- Political and policy uncertainty affecting trade, sanctions and regulation is generating increased levels of investor concern, with impact on the global economy and financial markets.
- With volatility anticipated to remain elevated, Citi analysts believe that a highly diversified multi-asset class portfolio approach remains essential in today’s environment.
Some of the main political signposts and geopolitical risks that could move markets in 2019 include:
- On 7 June, President Trump announced the signature of an agreement with Mexico that “indefinitely suspended” the 5% tariffs scheduled to be implemented by the US beginning 10 June. The deal came with Mexico’s commitment to a series of measures aimed at curbing migration across the US-Mexico border.

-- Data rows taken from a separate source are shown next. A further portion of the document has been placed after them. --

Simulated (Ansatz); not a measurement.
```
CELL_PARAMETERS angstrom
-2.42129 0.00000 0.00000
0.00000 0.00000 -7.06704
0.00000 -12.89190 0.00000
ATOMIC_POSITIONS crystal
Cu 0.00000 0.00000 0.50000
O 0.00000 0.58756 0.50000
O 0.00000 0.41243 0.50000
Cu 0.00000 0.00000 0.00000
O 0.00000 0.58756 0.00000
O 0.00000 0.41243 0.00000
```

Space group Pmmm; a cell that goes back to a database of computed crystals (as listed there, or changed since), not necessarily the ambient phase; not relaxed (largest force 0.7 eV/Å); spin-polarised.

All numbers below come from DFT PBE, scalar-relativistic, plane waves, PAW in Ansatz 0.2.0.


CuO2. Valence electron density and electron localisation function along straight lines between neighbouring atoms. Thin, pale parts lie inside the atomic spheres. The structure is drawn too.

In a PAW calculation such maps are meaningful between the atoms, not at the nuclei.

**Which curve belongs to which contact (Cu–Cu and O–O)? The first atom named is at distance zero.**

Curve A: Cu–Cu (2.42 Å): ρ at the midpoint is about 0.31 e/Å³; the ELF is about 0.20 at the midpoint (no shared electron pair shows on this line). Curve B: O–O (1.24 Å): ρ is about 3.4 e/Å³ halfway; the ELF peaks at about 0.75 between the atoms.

- In Citi’s view, while this removes the immediate trade threat and its potential consequences, the risk of the US continuing to threaten Mexico (and other trade partners) with protectionist measures remains. Citi analysts also continue to believe that US-EU trade tensions have not peaked despite the delay in the implementation of the auto tariffs on the EU and Japan (for 6 months in exchange of a deal to restrict exports to the US).
- The US and North Korea talks have again hit an impasse following the Hanoi summit in February 2019 as Pyongyang is demanding sanctions relief before it begins to denuclearize, while the US insists that Pyongyang relinquish its nuclear weapons before any economic pressure is eased.
- On 10 May, the US announced the imposition of tariffs of an additional 15% on $200bn of imports from China. China retaliated by increasing the punitive tariff rate on US$60bn of imports from the US.
- On 6 May, the People's Bank of China (PBoC) announced a Reserve Requirement Ratio (RRR) cut for small and medium-size banks. If necessary, the RRR could be further lowered, and more aggressive easing measures such as interest rate cuts could also be expected. On the fiscal front, government bond issuance accelerated earlier this year, and infrastructure spending has started to rebound. Citi analysts believe the next round of fiscal policy stimulus could focus on durable consumption. If the various tax cuts were to fail to boost growth, the authorities might revert to the old ways, namely more infrastructure investment. Given that the scope for fiscal and monetary stimulus remains large in the near term, Citi analysts believe the negative impact from additional tariffs may be managed better this time.
- Prime Minister May announced she will step down as Conservative Party leader on 7 June, paving the way for a contest to decide a new Prime Minister.
- The UK is scheduled to leave the EU on 31 October, so the new PM needs to decide quickly whether to try and leave with or without a deal. However, an anti-EU leader may struggle to hang on to a parliamentary majority, which makes it difficult to pass any kind of Brexit, or any other legislation. Hence, Citi analysts expect the PM to call a general election to get a mandate for Brexit and other policies. A second Brexit referendum is a possible alternative, but without control of Parliament would be risky in terms of the question on the ballot. It would not produce a majority in Parliament for other policies.
- Updated forecasts from the European Commission in May showed a cut in Italy’s GDP growth projections for 2019 down to 0.1%, with a projected widening in the Italian fiscal deficit to 3.5% of GDP, breaching EU’s 3% limit.
- Euro zone’s third-largest economy could be hit with a fine of 3 billion euros by the European Commission for accumulating debt and deficits that break EU rule.
- On April 22, the United States announced it would no longer grant waivers to buyers of Iranian crude that are expired in May. Iran has threatened retaliation over the US decision to remove sanctions waivers by closing the Strait of Hormuz, a key waterway in the Middle East which carries a fifth of the world’s traded oil. All oil exports of Iraq, Kuwait, UAE, Qatar and Bahrain pass through the narrow passage, as well as some exports from Saudi Arabia. Any attempt by Iran to block this would heighten regional geopolitical tension.